September 07,2009

China Expands Investment in South Africa and the Whole Continent

By CSC staff, Shanghai

Although trade has declined between China and Africa in the global slowdown, China still sees this as a good time to expand investment in Africa. With the help of the China-Africa Development Fund (CADF), China's large state-owned enterprises (SOEs) are entering the field of industrial infrastructure in South Africa.


South Africa is seeking business opportunities now to help firms with difficulties in financing. At the beginning of this year, it launched a three-year infrastructure investment plan, amounting to 787 billion rand (1 rand = about 0.89 yuan).


Chinese SOEs are mainly interested in sectors such as energy, transportation, information and telecommunications, infrastructure, mining, agriculture and manufacturing.


To support and encourage Chinese enterprises to invest in Africa, in 2007 China founded the CADF, with an initial investment of $1 billion, to establish three to five trade and economic cooperation zones. CADF has cooperated with a number of large domestic firms, including Sinosteel Corporation, China National Building Material, and Hainan Airlines, completed investment decision-making for more than 20 projects, and invested over $500 million of its own while promoting investment of more than $20 billion by Chinese companies. In March, China and South Africa signed a framework agreement. The South Africa branch of CADF looks for Chinese enterprises to invest in Africa and is providing assessment for financing in power and alternative energy-related projects there.

It is expected that by the end of this year the total investment CADF has committed will reach $700 million, and the actual investment will total about $300 million. Li Jiping, vice-president of China Development Bank, said in an interview that CADF has plans to raise $2 billion for expanding business links in China and Africa.


Pumla Ncapayi, Director of Export Promotion for the South African Ministry of Trade and Industry, said that his department has close ties with CADF's other activities and programs in South Africa. "We believe that the role of investment in infrastructure and trade in reducing poverty and promoting regional economic development can't be overstated. In this regard, we think that CADF will play a key role."


Yunus Hoosen, director of Investment Promotion for the Ministry, says, "We have special financial support, and our development banks cooperate with Chinese banks. Therefore, projects approved by CADF can be financed quickly."
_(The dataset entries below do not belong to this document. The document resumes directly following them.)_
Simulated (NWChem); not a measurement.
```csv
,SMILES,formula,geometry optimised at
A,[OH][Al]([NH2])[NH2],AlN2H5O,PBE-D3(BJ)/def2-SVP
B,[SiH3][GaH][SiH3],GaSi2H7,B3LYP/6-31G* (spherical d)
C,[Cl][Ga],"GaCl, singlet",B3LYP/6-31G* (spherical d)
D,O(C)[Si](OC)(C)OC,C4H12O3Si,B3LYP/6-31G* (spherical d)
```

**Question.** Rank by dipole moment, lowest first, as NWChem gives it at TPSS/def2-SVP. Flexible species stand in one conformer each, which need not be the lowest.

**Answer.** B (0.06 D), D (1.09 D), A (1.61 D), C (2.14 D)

Sinosteel Corporation is the largest Chinese firm in terms of investment volume in South Africa at present, and last year committed to add new investment of $400 million in Limpopo Province. Last year, China Industrial and Commercial Bank acquired a 20% stake in Standard Bank of South Africa. In July this year, China Construction Bank signed a strategic cooperation memorandum with First Rand Bank, the second-largest banking group in South Africa. Shenzhen Huaqiang Holdings Limited, CADF, and the South African Industrial Development Company plan to join hands in investing $250 million for the establishment of a theme park covering 770,000 square meters. CADF also supports power generation projects and vehicle programs.

The trade volume between China and 53 countries in Africa reached $106.8 billion in 2008, exceeding $100 billion for the first time. Due to the international economic situation, Sino-African trade declined in the first six months to $37.07 billion, down 30.5%, year-on-year.


According to the Ministry of Commerce, China's 2009 direct investment in Africa totals $552 million, up 81%, year-on-year. By the end of 2008, China's direct investment had reached nearly $50 billion. Currently, there are over 1000 Chinese enterprises approved or filed with the Ministry of Commerce operating in Africa in many fields such as trade, production and processing, resource development, transportation, agriculture, and comprehensive agricultural development.

The Ministry of Commerce says that African countries lack building funds due to the financial crisis, so the cost advantage of Chinese enterprises has become prominent. In the first six months of this year, new labor contracts signed by Chinese enterprises in Africa reached $ 22.45 billion, and the completed turnover totaled $11.53 billion, up 25% and 61.1%, respectively. "Since the founding of the China-Africa Cooperation Forum, China-Africa trade has contributed 20% to African economic growth," said He Wenping, director of Africa Research Center of Chinese Academy of Social Sciences.